Given my stomach pains, I started reasoning that I had made a huge mistake. The landlord probably wasn’t even in New York—rich people go skiing for the weekend or escape to Florida during the winter. What had I been thinking? Okay, sure, I made an aggressive (or just mathematically stupid) error in selecting the court date, but now, I had wasted two valuable days freezing my ass off. A responsible lawyer would have already re-drafted and re-filed the motion. One overly aggressive move made worse by a second.
And then, just as I began to truly consider leaving, the owner emerged from his compound with his brief case. It was 10:17 AM.
I waited the excruciating 45 seconds for the landlord to descend the steps of his brownstone, go through the compound fence, lock it, and step onto the sidewalk. I opened the car door, literally tumbled out in front to him, thrust the 900-pages at his body, and, said, “you’ve been served.”
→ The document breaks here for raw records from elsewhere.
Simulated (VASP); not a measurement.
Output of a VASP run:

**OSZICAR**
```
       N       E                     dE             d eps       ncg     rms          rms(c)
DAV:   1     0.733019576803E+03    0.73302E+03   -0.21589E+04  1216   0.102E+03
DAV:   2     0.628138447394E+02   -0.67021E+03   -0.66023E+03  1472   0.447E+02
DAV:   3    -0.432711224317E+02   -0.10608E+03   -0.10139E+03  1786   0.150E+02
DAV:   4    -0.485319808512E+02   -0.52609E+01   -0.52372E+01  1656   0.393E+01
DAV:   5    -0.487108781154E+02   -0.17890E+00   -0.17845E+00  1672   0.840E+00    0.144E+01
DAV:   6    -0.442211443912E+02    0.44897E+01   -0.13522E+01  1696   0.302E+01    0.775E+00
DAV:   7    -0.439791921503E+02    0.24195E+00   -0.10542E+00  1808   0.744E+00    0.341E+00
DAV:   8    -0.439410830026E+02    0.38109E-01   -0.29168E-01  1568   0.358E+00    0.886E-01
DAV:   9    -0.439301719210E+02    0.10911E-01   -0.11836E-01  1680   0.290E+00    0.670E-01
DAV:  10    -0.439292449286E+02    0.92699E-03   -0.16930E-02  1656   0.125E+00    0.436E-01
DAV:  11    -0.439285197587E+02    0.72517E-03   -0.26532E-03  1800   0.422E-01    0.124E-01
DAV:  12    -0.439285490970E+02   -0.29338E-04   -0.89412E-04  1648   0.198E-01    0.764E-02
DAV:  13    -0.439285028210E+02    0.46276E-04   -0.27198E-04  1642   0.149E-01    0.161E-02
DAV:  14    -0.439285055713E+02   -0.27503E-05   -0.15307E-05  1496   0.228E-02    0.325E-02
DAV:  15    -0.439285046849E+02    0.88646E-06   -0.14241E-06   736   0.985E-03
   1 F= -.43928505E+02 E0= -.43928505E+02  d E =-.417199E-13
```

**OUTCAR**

The owner looked shaken as the papers fell to the ground. “Those are for you, take them,” I demanded in a voice that didn’t sound like my own, as I pointed to the mountain of papers on the sidewalk.
He looked to his left and then his right. I remembered, that, in front of his neighbors, he might actually experience the otherwise elusive emotion of shame. He scooped up the papers, and ran inside.
Lamentably, there was no time to ask to use the bathroom.
. . .
When the tenants and I arrived in court the following week, the owner’s attorney approached me in the hallway. “You know my client didn’t get served. He never does. So we’ll first be having a hearing on service as a preliminary matter.”
A challenge to service could delay our trial on the merits for weeks or months. Classic delay tactic.
“Did you read the affidavit of service?” I asked the attorney, thrusting a copy (aggressively) in his face. I had created a detailed narrative of my trials and tribulations for the pleasure of the court.
“Read it,” I demanded.
I could see opposing counsel had no intention of reading anything so I offered him the Cliff’s Notes:
“Your client is a dirt bag who dodged my process server. It cost us $150.00. So I waited outside his house for 15 hours personally over the course of two days. And if you challenge service, I am going to tell the court how your client dodged service in bad faith, and then take off my boot and show the judge the frost bite on my left big toe.”
Opposing counsel stared at me. “You’re not serious?”
“Deadly, serious,” I told him.
Though I’m not sure what got into me, I had one last aggressive move left: I dramatically put down my court file, hunched down, and began to take off my left boot.
“I’m going to show you right now,” I told the attorney.
“Maybe we should subpoena the National Weather service to see if it was really that cold last week,” he half joked. I kept unlacing my boot. I was down to my sock when he protested: “Stop. Put your shoe back on. We concede service. We concede.”
Thank goodness. I was completely bluffing on the frost bite.
. . .
The rest of the story is a long one–a story that is still technically going on. All I can say for now is that the tenants fought like hell, won the day, and would go onto to win an unprecedented victory during the court date to follow. Although I’m no longer their lawyer, I feel humbled and privileged to have represented them.